# Calculating time to eject liquid from cylinder with nozzle

## Main Question or Discussion Point

Say I have a device that looks like a large syringe, filled with some liquid (water). On the "plunger" side I have a flat plate say, that holds the water in the cylinder. On the "nozzle" side, the water is hold in by some cover. I eject the water by striking the flat plate with a weight of mass "m" moving at a velocity "v" (which knocks off the cover). Say the plate is of diameter "D" and the nozzle is of diameter "d". Is it possible to calculate the time it takes to eject all the water from the cylinder. Does it depend on the viscosity?

Roger

Related General Engineering News on Phys.org
FredGarvin
Sure. It all depends on how in depth you want to get. As a first, very rough pass, you can simply use continuity to calculate the volumetric flow rate.

If the plate is moving with $$V$$ velocity (and you can make the assumption that the fluid is moving with the same velocity) and the large area has an area of $$a$$ then the volumetric flow $$Q$$ in that section is
$$Q=V*a$$

Through continuity that is how much should be flowing out of the nozzle section. To calculate the time, divide the volume of the syringe by the volumetric flow rate.

Again, this is a very rough approximation. You can get pretty complicated if you want.

How does the mass of the weight, and the fact that it impacts the "syringe" affect the calculation?

AlephZero
Homework Helper
Assuming the syringe is rigid and rigidly fixed to something, and the fluid is incompressible, when the mass hits the plate it decelerates rapidly. The force which decelerates it will produce a high pressure in the fluid. That will knock off the cap and force some fluid through the nozzle.

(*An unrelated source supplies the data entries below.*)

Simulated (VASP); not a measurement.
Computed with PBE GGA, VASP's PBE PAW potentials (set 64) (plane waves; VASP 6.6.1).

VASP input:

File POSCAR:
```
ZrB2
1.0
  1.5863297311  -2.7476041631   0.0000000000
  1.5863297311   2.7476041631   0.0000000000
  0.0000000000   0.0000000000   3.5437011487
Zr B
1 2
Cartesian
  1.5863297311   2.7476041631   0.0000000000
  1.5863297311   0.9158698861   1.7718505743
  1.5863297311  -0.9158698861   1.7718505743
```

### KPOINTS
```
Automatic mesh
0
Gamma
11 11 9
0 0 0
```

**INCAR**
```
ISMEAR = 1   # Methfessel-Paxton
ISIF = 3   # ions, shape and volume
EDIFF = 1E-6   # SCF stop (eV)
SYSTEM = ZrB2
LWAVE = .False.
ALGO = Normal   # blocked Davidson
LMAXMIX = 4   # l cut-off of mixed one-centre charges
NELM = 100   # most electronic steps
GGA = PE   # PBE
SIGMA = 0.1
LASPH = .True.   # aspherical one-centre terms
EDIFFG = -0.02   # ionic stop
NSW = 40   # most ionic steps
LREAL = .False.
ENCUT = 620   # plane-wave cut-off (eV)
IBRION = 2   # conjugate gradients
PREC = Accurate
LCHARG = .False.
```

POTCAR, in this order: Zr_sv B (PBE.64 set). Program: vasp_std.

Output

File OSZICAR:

However this seems a very inefficient way to try to empty the syringe (assuming it's horizontal and gravity is irrelevant). The reason is that to keep the flow going, the flow through the nozzle must be faster than the flow down the syringe (the area is smaller, so the velocity must be higher to move the same volume of fluid per second). So you need to accelerate the fluid through the nozzle. To do that you need to maintain some pressure inside the syringe for the whole time it is emptying.

I expect what would actually happen is that as soon as a small amount of liquid flows out, the pressure in the syringe will drop to zero and the flow will stop.

The fix for this would seem to be using a bigger mass (probably much bigger than the mass of the fluid inside the syringe) but then the initial impact would produce a very high pressure that might burst the syringe rather than producing the flow you want.

Playing with a toy syringe will show that you need a steady (and fairly small) force for the whole time the syringe is emptying, not a big force for a short time.

If the "syringe" is really just a cylinder with two end caps but no nozzle, then the need to maintain the pressure goes away. In that case you could calculate the time to empty the fluid farly well using conservation of momentum - the same as school physics impact problems. The initial pressure pulse during the impact should be high enough to knock the cap off. You would have do design it so the "plate+mass" could travel down the syringe like a piston (without too much friction) to push the fluid out.

Well actually I was looking at this system as a "brake" for the weight, where the "syringe" would slow it down to a standstill. So if seen in that light, what you say is good I guess. So I want to calculate the time for the weight to come to a stop.

Why not use a piston damper in a viscous fluid?

AlephZero
Homework Helper
Unless ejecting the fluid is an important part of what the device does, then buying a ready made damper (shock absorber) would be a better plan than trying to design one from scratch.

For commercial dampers with a lnear response, the force is specified as proportional to the velocity. (There are other types available with more complicated response for applications that need them). You should be able to work out what force you need to stop the mass in the way you want and then find a damper the right "size" to do the job. Usually the distance needed to stop the mass is more critical than the time, but obviously time and distance are related by the initial velocity.

There are 3 sort of fluid mechanics calculations in my experience:

1 "school level", which are fine for understanding the theory of how fluid devices operate (Bernoulli's principle, etc, etc) but usually much too simplified to give realistic answers.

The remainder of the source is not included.